PDf Conversion of file with TXT extension, but inside EML

Hello,

we have a few questions:

Baseline:
We have an email attachment (See Attachment) which extension is .TXT. Therefore, we take for the PDF conversion Aspose.Words.

The problem is that the attachment is actually an EML file.

1.) When we convert this file with Aspose.Words is not, as expected, the pure text in PDF, but similar to a mail, only without header info.
-> Why isn’t there a pure text in the PDF?
-> How does Aspose decide whether it comes out as pure text or re-formatted in PDF?
-> If Aspose already detects that it is an EML file, why are the headers removed?
-> How can we sure that when converting a “pure” TXT file, even pure text in PDF will come out without any format adjustments?

2.) Is there a way of Aspose to analyze a TXT to determine that it is an EML file and then use Aspose.EMail to convert?

EMLInside.zip (84.9 KB)

Thank you and greetings,
Andy

@AStelzner Extension does not matter to Aspose.Words, because it analyzes the file and detects it’s real file format. In your case original file format is detected as MHTML. You can use FileFormatUtil to detect original document format. Please see our documentation to learn more about detecting file format.

In your case if you run the following simple code, you will get MHTML:

FileFormatInfo info = FileFormatUtil.DetectFileFormat(@"C:\Temp\EMLInside.txt");
Console.WriteLine(info.LoadFormat);

Thanks!

Following questions are not answered :slight_smile:
-> If Aspose already detects that it is an EML file, why are the headers removed in the PDF?
-> How can we sure that when converting a “pure” TXT file, even pure text in PDF will come out without any format adjustments? Aspose.Cells to PDF Converter? What is the “best practice” for plain text?

@AStelzner

Aspos.Words simply loads the document as MHTML. If you change extension of your file to .mhtml and open it in the browser, you will see exactly the same content.
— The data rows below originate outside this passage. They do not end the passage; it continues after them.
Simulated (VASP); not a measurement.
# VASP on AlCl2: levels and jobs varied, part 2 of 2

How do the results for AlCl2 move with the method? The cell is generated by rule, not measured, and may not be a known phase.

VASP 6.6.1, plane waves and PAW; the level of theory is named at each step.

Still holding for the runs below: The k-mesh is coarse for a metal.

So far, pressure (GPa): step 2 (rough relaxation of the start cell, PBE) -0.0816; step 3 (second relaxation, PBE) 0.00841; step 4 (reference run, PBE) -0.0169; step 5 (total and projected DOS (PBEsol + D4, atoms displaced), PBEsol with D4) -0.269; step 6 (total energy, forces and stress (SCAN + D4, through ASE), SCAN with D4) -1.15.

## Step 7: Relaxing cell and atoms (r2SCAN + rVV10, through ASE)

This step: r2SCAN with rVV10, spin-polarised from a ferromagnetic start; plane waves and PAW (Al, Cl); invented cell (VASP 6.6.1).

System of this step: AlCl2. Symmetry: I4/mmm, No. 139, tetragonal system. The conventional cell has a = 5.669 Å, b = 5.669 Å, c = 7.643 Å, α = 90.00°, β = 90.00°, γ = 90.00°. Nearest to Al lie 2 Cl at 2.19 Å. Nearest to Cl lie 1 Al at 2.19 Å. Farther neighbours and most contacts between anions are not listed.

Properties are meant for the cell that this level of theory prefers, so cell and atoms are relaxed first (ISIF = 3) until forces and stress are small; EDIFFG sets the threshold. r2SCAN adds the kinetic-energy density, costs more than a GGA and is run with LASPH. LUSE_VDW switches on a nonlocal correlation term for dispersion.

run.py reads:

You can explicitly specify load format, but in this case in the output document you will see the internal representation of your MHTML file. Like if you open it in notepad. For example the following code will produce this output: out.pdf (179.7 KB)

LoadOptions opt = new LoadOptions();
opt.LoadFormat = LoadFormat.Text;
Document doc = new Document(@"C:\Temp\EMLInside.txt", opt);
doc.Save(@"C:\Temp\out.pdf");

What tool to use depends on your original load format.